Graveyards can be weird and scary places, especially if you don’t know much about them. But it turns out, there’s a lot of art and history in a cemetery ... if you know where to look.
David Habben knows where to look. He’s a paramedic by day, but when he’s not working, he’s researching and photographing historic graveyards and cemeteries.
“I've been doing this for a little over 25 years,” said Habben.
He travels a lot. He’s been to places like Ireland, Malaysia and Kuala Lumpur and he always stops off at local cemeteries and graveyards to do a little research.
“Every once in a while I find a new symbol I haven't seen.”
Sometimes you can find amazing stories.David Habben
Those symbols were a kind of a shorthand because there’s not a lot of room on gravestones and they were a way to convey a lot of information without words.
“Butterflies, for example. It's relating to flying to heaven. The soul has been released and it's a happy place,” he said.
Roses are another common symbol that was used to signal the age of the person who had passed.
“A fully bloomed rose you will see on the gravestone of an adult. And you may see also roses that are just very tiny buds and that would be for an infant or a child,” said Habben.
A fully blooming rose meant motherhood.
“And often they'll be a tiny little bud that's literally broken off of the stem in the carving and that indicates the infant or the child that's died.”

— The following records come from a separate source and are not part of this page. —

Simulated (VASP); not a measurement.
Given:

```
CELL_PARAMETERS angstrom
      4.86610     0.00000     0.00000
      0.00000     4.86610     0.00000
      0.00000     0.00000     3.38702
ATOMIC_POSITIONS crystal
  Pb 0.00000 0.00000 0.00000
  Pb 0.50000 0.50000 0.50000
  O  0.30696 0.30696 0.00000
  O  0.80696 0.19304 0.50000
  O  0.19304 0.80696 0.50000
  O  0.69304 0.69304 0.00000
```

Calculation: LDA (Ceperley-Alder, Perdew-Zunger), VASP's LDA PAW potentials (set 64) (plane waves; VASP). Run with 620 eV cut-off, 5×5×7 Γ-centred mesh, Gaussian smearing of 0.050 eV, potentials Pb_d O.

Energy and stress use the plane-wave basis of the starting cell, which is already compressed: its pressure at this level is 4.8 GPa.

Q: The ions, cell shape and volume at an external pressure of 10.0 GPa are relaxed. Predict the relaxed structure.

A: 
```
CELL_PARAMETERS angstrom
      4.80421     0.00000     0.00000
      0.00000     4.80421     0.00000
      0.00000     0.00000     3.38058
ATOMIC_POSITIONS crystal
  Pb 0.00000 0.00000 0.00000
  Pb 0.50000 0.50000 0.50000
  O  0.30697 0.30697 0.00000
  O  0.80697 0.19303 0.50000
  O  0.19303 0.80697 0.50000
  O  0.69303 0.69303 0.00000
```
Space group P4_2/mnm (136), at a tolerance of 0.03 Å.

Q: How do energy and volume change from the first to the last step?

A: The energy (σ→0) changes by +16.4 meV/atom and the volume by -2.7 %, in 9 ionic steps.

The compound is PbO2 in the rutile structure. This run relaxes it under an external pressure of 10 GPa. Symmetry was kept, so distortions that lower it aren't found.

Habben said the symbols used to be quite common, but their meaning has been lost over time.
“It's kind of a lost language,” he says.
But not lost forever.
“They are returning. People are realizing that, you know, this is very decorative. It's very nice to see on grandma's grave.”

Habben also said graveyards are a place to learn a lot about history, art and people.
“Everybody's got a story. Not everybody's famous, but everybody has a story and it's really interesting.
David Habben will be talking about the “Lost Language of Cemeteries and Graveyards” on September 2 and 9 at the Osher Lifelong Learning Institute in Boise.